The wettest and wildest planting season US farmers can remember

Picture: Bloomberg
Picture: Bloomberg

Michael Hirtzer, Shruti Date Singh and Isis Almeida

There has never been a spring planting season like this one. Rivers topped their banks. Levees were breached. Fields filled with water and mud. And it kept raining.

It was raining when US farmers, a year into being squeezed out of the world’s largest soybean market by the trade
war with China, were supposed to start putting down crops.

It was raining when President Donald Trump risked starting a feud with Mexico, the biggest buyer of U.S. corn, by threatening to slap tariffs on its exports.

“You hear words like biblical, unprecedented,” said Sherman Newlin, a corn and soybean farmer in Illinois. “That’s all

The storms and rains may soon lift, but the layers of uncertainty just keep adding up. Farmers who have lost access to Chinese soy buyers don’t see relief on the horizon. Other countries may chip away at corn exports. With Brazil reaping a bumper crop while US farmers watched the weather, buyers in Asia were shopping for South
American grain.

Now there are the fears about Mexico, which bought about $5.5 billion in US grain and soy shipments last year.

Tariffs could also upend ratification of the new trade agreement between Mexico, the US, and Canada, said Beth Ford, chief executive officer of Land O’Lakes Inc. “Stress is at a tipping point for many in farm country,” she said.

“The last thing they need right now is more uncertainty.”

The National Grain and Feed Association agreed, saying in a statement that the duties “unquestionably will jeopardize” the accord.

“It is fair to say that there has never been a geopolitical situation in modern times like the one we have right now,” Matt Campbell, a risk management consultant at INTL FCStone, said in an email.

There has never been weather like this, either. The 12 months that ended with April were the wettest ever for the
contiguous U.S. That spurred other firsts: Corn plantings are further behind schedule for this time of year than they have been in records dating to 1980 and analysts are predicting an unheard-of 6 million acres intended for the grain may simply go unsown this year.

“Every farmer that I talk to says, ‘I’ve never seen anything like this in my life,’ and these are not 20-year-olds,” said Tom Sleight, CEO of the US Grains Council, a trade group.

Ripple effects are already hitting businesses reliant on grains, especially corn, the most widely grown U.S. crop.
Amid the deluge, prices slumped for cattle heading to feedlots to bulk up on corn, which surged 18% in May, the most in a month since 2015. And the grain rally sent shares tumbling for Tyson Foods Inc. and Pilgrim’s Pride Corp., whose chickens feed on corn.

Meanwhile, demand for fertilizer and other crop chemicals has been slammed. Hedge funds who had made massive bets that corn prices would decline drastically cut those positions this week, US Commodity Futures Trading Commission data showed on Friday.

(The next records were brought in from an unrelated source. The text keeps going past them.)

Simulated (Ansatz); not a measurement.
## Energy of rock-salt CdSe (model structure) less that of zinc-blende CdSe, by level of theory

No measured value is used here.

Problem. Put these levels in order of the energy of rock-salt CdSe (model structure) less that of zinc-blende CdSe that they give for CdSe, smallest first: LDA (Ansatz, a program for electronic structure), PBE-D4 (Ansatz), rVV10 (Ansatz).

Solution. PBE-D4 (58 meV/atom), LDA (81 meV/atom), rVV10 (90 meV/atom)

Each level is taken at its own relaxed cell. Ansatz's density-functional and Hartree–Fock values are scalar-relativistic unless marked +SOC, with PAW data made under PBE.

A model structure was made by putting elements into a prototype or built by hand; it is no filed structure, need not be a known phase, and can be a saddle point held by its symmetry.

Even if the heavy rains do break, as forecast, through June 10, it may be too late for some.

In Keota, Iowa, Lindsay Greiner sowed his 700 acres of corn toward the end of April -- and then wasn’t able to get into his soaked fields for five weeks. He’s expecting much lower yields this year than last.

The crop right now is yellow. “It should be green,” he said. “It looks so bad.” In Illinois, Newlin, whose farm is about a four-hour drive south of Chicago, said he has been rained out most days since he started planting on May 17. He did manage to sow about 60pc of the 1,000 acres where he wanted to put down corn, but standing
water and muddy conditions in those fields likely will drag down yields.

His crop insurance coverage will begin to decline after June 5. Generally, insurance claims for crops that can’t be
planted pay out at less than half of the value of what would have been the harvest. The $16 billion in farm aid that Trump has promised to help farmers won’t be of any help, as it’s now framed, to anyone who can’t get seeds into the ground.

Newlin called the planting season “a disaster.” “Anything in our area that had been planted looks like junk,” he said. “The weather just won’t give you a break.”